Location: Machynys
TRADITION SUGGESTS that mad monks haunt the Machynys area, a fact that is hotly disputed by the people who resided there. Members of some of the local families had lived there for hundreds of years and the descendants of these families say that the only apparitions are the ghosts of the lost villagers haunting the development site.
The former residents recall that they had ancestors dating back to the time when there was a monastery where the Mansion House was later built“ who had never lived in any other part of town. One former resident was proud to confirm that she was one of 11 children in the fourth generation of family living at Bwlch-y-Gwynt and remembered playing in the fields that separated the two villages of Bwlch-y-Gwynt and Machynys and never saw any ghosts.
Before the contractors moved in the Llandeilo-based archaeology team were called upon to present a report to the Carmarthenshire County Council to try to determine what level of preservation would be necessary to avoid the further loss of one of Llanelli’s oldest habited sites, originally thought to have been a priory. The archaeologists did confirm that there was evident to suggest the site dated back to the 13th century.

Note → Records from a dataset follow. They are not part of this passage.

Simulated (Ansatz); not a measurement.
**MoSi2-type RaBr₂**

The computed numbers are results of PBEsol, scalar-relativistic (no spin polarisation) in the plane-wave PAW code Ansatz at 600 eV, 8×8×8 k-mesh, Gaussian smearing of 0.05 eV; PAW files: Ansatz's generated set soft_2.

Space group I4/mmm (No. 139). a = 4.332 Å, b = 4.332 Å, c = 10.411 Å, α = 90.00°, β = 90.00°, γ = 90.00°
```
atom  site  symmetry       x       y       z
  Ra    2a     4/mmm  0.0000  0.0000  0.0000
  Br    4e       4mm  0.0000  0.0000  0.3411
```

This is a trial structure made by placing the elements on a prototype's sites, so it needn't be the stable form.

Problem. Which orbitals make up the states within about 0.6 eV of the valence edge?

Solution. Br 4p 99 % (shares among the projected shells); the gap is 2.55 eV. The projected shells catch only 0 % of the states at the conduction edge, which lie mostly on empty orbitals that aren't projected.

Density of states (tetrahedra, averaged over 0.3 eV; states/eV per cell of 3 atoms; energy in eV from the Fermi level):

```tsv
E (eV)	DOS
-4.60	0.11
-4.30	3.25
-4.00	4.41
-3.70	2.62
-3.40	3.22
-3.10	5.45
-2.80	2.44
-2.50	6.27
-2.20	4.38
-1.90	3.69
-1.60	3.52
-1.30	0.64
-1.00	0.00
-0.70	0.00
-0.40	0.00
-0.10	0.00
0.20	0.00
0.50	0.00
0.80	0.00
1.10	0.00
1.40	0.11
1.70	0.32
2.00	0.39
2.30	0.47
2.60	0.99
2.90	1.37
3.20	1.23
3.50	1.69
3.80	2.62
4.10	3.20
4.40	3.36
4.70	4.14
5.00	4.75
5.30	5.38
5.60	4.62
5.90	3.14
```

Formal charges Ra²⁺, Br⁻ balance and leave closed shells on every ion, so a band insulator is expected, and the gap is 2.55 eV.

One of the archaeologists who investigated the site of the former Vaughan and Stepney Machynys Mansion House, commented on that fact that there appeared to be much myth and legend about the site and whatever had existed there had a very colourful past.
It is known that the old Mansion House, which was probably turned into a farm during the time of Sir John Stepney 8th Baronet, had vaulted cellars. It was most likely this that gave rise to the legend that the monks who had built a monastery on the site of the farm house, had also built a secret passage which led to a tunnel linking the old monastery with Llanrhidian Church across the estuary.